Hedging parameter selection for basis pursuit

TL;DR

This paper introduces a new hyper-parameter selection method for LASSO in compressed sensing, combining Hedge online learning with stochastic Frank-Wolfe, achieving comparable prediction accuracy to cross-validation with less computation.

Contribution

It proposes a novel hyper-parameter selection approach for LASSO using Hedge and Frank-Wolfe methods, reducing computational cost while maintaining accuracy.

Findings

Achieves prediction performance comparable to cross-validation.

Reduces computational cost of hyper-parameter tuning.
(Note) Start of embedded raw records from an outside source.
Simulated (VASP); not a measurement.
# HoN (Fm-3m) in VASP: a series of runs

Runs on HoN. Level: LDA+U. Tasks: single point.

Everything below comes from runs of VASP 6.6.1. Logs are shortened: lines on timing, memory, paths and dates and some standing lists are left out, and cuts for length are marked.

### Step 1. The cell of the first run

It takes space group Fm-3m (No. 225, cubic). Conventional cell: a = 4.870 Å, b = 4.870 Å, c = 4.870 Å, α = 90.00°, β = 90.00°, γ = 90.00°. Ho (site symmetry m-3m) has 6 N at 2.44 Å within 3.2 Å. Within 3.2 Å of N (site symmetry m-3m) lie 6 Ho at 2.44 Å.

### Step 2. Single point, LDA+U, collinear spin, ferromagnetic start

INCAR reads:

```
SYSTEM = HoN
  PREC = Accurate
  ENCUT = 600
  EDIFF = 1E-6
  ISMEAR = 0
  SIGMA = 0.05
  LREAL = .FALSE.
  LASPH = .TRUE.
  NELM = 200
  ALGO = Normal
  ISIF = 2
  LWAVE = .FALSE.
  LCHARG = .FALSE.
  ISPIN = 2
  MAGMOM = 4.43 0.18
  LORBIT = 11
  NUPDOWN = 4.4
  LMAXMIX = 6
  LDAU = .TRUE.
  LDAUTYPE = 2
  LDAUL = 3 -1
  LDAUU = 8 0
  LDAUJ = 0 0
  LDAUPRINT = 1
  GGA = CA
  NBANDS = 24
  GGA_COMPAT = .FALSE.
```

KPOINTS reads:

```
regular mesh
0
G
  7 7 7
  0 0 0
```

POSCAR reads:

Demonstrates effectiveness in high-dimensional estimation.

Abstract

In Compressed Sensing and high dimensional estimation, signal recovery often relies on sparsity assumptions and estimation is performed via $\ell_1$-penalized least-squares optimization, a.k.a. LASSO. The $\ell_1$ penalisation is usually controlled by a weight, also called "relaxation parameter", denoted by $\lambda$. It is commonly thought that the practical efficiency of the LASSO for prediction crucially relies on accurate selection of $\lambda$. In this short note, we propose to consider the hyper-parameter selection problem from a new perspective which combines the Hedge online learning method by Freund and Shapire, with the stochastic Frank-Wolfe method for the LASSO. Using the Hedge algorithm, we show that a our simple selection rule can achieve prediction results comparable to Cross Validation at a potentially much lower computational cost.